1. 23

    null is not the issue” followed by replacing it with something that is part of the domain model which represents the fact that the value is not defined is pretty much what I would call “null is exactly the issue”.

    I don’t think anybody was arguing that null/Nothing/None represent inputs for which no meaningful operation is possible, these states are often unavoidable.

    1. 12

      The article describes a problem I have seen multiple times in real-world programming companies. I think people cargo-cult the idea that null is bad and decide to eliminate null without understanding why it’s bad, and end up reintroducing most of the problems they previously had with null.

      1. 6

        (I’m the author) Hi, that was exactly my point :-) people just read that null is bad and go on to even worse solutions (like the NOP). I’ve chosen to write examples in java because it’s the target audience. Optional has a lot of issues, but at least it’s a marker and it’s in the stdlib, so it’s a good first step for people new to this kind of things.

        1. 5

          Your article does not actually include samples or discussion of the Null Object Pattern. If you’re thinking of this code sample, this is the sentinel value antipattern:

          // Turbo-bad
          String notThere = ""; // or "N/A", etc
          String there = "my string";
          
          1. 1

            You and I and probably everyone in this thread know that, but there are a substantial number of people who would call that “the null object pattern”, and there’s not (to the best of my knowledge) a well-known definition or blog post that one can link to to clearly explain the distinction.

            1. 1

              I didn’t include a complete NOP example to keep things short. I’ve put a link to the wikipedia page for those interested. Regarding the article goal about having a proper domain model, sentinel value and NOP are in the same problem: not representing missing values at a structural level.

              1. 1

                It depends on the domain though. Sometimes a null object is a legitimate way to represent absence (e.g. there are cases where an empty list correctly represents that a user hasn’t added anything to that part of their profile)

      2. 3

        Add Optional<T> to that list, since people often mistaken that for not being null in disguise.

      1. 14

        I think the underselling of the performance penalties of using UUIDs for keys makes this article borderline misleading. You are taking about massive increase in index storage, and at times extraordinary cost on complex queries across multiple tables (all those jumbo UUIDs add up), you lose clustering, you lose consistent semantics external tools and systems often expect (read: some search systems, /u/ephess pointed out even gist/gin indexes!).

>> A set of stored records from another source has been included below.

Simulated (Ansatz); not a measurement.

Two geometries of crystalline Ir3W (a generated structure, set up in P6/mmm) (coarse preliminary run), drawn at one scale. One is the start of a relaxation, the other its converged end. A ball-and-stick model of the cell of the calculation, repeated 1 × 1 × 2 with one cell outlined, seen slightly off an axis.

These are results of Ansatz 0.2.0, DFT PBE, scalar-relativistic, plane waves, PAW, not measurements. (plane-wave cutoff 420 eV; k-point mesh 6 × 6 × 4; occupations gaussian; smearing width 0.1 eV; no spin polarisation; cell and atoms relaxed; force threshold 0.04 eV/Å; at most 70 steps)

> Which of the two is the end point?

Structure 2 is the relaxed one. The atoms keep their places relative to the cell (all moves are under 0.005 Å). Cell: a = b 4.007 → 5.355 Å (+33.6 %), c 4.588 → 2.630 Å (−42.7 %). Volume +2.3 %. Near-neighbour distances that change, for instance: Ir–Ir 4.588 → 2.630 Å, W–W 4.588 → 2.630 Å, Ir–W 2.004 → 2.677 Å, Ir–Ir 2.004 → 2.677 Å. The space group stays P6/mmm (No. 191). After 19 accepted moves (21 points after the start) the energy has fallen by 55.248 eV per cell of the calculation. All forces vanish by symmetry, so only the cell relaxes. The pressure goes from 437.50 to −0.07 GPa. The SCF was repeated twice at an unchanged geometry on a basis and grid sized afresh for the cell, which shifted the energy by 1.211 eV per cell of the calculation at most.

        My main issue with it – this is a classic “works great in dev, explodes in prod” solution. As systems grow, you tend to grow in both data and query complexity, both of which often will bite you with UUIDs in non-linear ways.

        1. 5

          I’ve been using UUIDs in production for some time now, with no problems. I would advise against them in tables with lots of rows (let’s say more than 100M) but that’s not that common.

          1. 7

            Well – our production experience differs. I have helped organizations “walk back” UUID primary keys (at non-trivial cost) 4 times in the last 7 years. In each case, they were selected by a developer, not a DBA during the early dev process for convenience and “safety” without a real understanding of the costs when you put UUIDs in a X way join… or they get into complex stored procs. The scaling is poor because of the way the DB engine leans on those primary keys.

            I am not opposed to UUIDs, I use them all over the place, but NOT in the primary key the DB engine needs to use to do work. You can get almost most of the benefits of UUIDs with none of the overhead by just having them in a separate field.

            1. 4

              I have a similar experience to robertmeta (although, most of my databases have had a fair amount of data in them). There are two types of indices: machine indices, and human indices. It’s best to leave the machine indices alone (the ‘id’ column in your table), and to make up whatever other indices you need to feel comfortable. In the cases where you mix these two worlds you often end up with hard-to-reason-about performance issues and a lack of some rare but still useful tools (range queries on id).